Showing posts with label lupita nyongo. Show all posts
Showing posts with label lupita nyongo. Show all posts

Saturday, March 31, 2018

Black Panther (2018)

Black Panther (2018): based on characters and concepts created by Jack Kirby, Stan Lee, Don McGregor, Billy Graham, and others; written by Ryan Coogler and Joe Robert Cole; directed by Ryan Coogler; starring Chadwick Boseman (Black Panther/ T'Challa), Michael B. Jordan (Erik 'Killmonger' Stevenson), Lupita Nyong'o (Nakia), Danal Gurira (Okoye), Martin Freeman (Everett Ross), Daniel Kaluuya (W'Kabi), Letitia Wright (Shuri), Winston Duke (M'Baku), Angela Bassett (Ramonda), Forest Whitaker (Zuri), and Andy Serkis (Ulysses Klaue):

Marvel's epic about its first African superhero is obviously a crowd-pleaser, based on its stunning box-office success. It's an enjoyable piece of work. Ryan Coogler and company do about as well as one can in these things when it comes to superhero characterization, and some of the early fight sequences are nicely staged without too many quick edits, especially a battle in a Korean casino.

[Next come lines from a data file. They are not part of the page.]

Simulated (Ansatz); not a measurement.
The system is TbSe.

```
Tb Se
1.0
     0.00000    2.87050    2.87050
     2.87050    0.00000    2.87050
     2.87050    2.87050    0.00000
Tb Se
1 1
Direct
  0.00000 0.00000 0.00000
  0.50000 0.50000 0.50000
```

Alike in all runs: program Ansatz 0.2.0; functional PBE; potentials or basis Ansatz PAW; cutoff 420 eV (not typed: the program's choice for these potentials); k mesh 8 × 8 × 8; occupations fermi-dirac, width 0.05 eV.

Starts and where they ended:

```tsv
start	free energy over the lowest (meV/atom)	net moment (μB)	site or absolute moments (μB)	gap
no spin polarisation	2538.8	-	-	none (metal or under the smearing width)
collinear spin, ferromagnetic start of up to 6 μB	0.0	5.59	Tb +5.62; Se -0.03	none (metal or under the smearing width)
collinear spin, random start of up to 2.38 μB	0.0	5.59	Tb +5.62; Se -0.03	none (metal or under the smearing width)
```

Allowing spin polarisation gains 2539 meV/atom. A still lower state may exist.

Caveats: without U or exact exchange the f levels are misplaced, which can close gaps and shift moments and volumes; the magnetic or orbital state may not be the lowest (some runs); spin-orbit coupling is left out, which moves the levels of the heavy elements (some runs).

We also get a good look at the high-tech kingdom of Wakanda in all its utopian, Afro-futuristic glory. Much of the visual design for the capital of Wakanda is thoroughly grounded in the work of writer-artist Jack Kirby, who co-created the Black Panther with Stan Lee in the pages of the Fantastic Four in the 1960's. Given the success of Black Panther and the even-more-Kirbyesque Thor: Ragnarok, Kirby's art still has some power to awe and delight.

I have my usual quibbles, some of them anyway. The final battle goes on forever and occurs on too many fronts to be dramatically satisfying. And changing the last name of sound- and vibranium-obsessed villain Ulysses Klaw (a spirited Andy Serkis, probably glad to be out of the motion-capture suit for once) to 'Klaue' is a hilarious moment in micro-managing "verisimilitude" in superhero movies.

For a rare moment, Marvel has a movie villain whose motivations make psychological sense in a serious way in Michael B. Jordan's inspired turn as Erik "Killmonger." He's about one personality change away from being a hero, which is what makes him so involving (well, that and Jordan's charismatic performance). He's almost a tragic hero, to the extent that one roots for him to "turn good."

Chadwick Boseman is terrific in the difficult role of the mostly saintly Black Panther. An all-star cast of women does great work as Black Panther/T'Challa's female honour guard, his teen-genius sister, his ex (a fun and funny Lupita Nyong'o) , and his mother, a regal Angela Bassett. Coogler and company even manage to navigate the potentially offensive Black Panther character known as Man-Ape, in part by never mentioning him by that name and instead making he and his people something other than antagonists. 

The tribal leader formerly known as Man-Ape (played by a solid Winston Duke) even gets some comic moments as he punctures the assumptions of Caucasian second-banana Bilbo, I mean, CIA agent Martin Freeman. Now that's good film-making! Highly recommended.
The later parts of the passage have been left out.